Staff:

Prof. Dr. Katharina A. Zweig, Technische Universität Kaiserslautern

 

Description:

The analysis of complex networks relies mostly on three different approaches: the identification of central nodes, the assignment of nodes to one or more groups of topologically similar other nodes, so-called clusters, and the identification of subgraphs occurring more often than expected by chance. Behind all of these approaches there are at least a dozen functions and measures to instantiate them, which all follow the same logic, which is, however, not always clearly defined. All of these approaches are today based on methods that make use of global properties of the graph like the distance between all pairs of nodes (O(nm+n^2 log n)), global ranking of similar node or edge pairs (O(n^2), or the comparison with random graph models of the same structure as the observed one (O(m log m)). Thus, none of these fundamental approaches can be directly transferred to the analysis of very large complex networks as needed today.
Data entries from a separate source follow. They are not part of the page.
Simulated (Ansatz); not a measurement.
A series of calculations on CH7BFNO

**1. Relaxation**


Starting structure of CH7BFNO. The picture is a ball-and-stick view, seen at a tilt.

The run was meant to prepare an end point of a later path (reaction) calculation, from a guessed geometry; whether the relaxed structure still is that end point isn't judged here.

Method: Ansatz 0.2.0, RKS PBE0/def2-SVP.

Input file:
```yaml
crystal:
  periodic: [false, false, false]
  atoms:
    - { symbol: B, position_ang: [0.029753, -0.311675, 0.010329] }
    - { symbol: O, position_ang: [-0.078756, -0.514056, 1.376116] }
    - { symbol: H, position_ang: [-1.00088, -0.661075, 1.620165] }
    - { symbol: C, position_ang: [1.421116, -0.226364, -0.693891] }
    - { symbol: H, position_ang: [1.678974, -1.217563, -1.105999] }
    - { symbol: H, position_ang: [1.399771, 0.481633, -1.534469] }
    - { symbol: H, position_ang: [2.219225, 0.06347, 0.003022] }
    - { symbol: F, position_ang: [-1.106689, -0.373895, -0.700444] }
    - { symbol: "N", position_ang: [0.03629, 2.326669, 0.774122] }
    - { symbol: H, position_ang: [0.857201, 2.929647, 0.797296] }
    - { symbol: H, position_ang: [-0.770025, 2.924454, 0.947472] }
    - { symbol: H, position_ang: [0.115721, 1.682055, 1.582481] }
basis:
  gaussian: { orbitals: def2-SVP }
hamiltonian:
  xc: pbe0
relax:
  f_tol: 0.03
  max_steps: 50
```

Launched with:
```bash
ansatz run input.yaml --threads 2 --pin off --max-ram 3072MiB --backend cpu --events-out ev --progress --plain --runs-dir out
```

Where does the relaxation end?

In this project, we will develop a model of local versions of these three approaches, which fundamentally describes how a corresponding measure can be transformed into a local variant of itself. The basic method is to develop algorithms based on graph theoretical reasoning where the algorithm engineering is informed by machine learning to include real-world properties of the data and real-life behavior of hardware. The newly developed measures and models will be put into praxis and their usefullness will be evaluated on big data of RIOT games, a USA-based computer game company.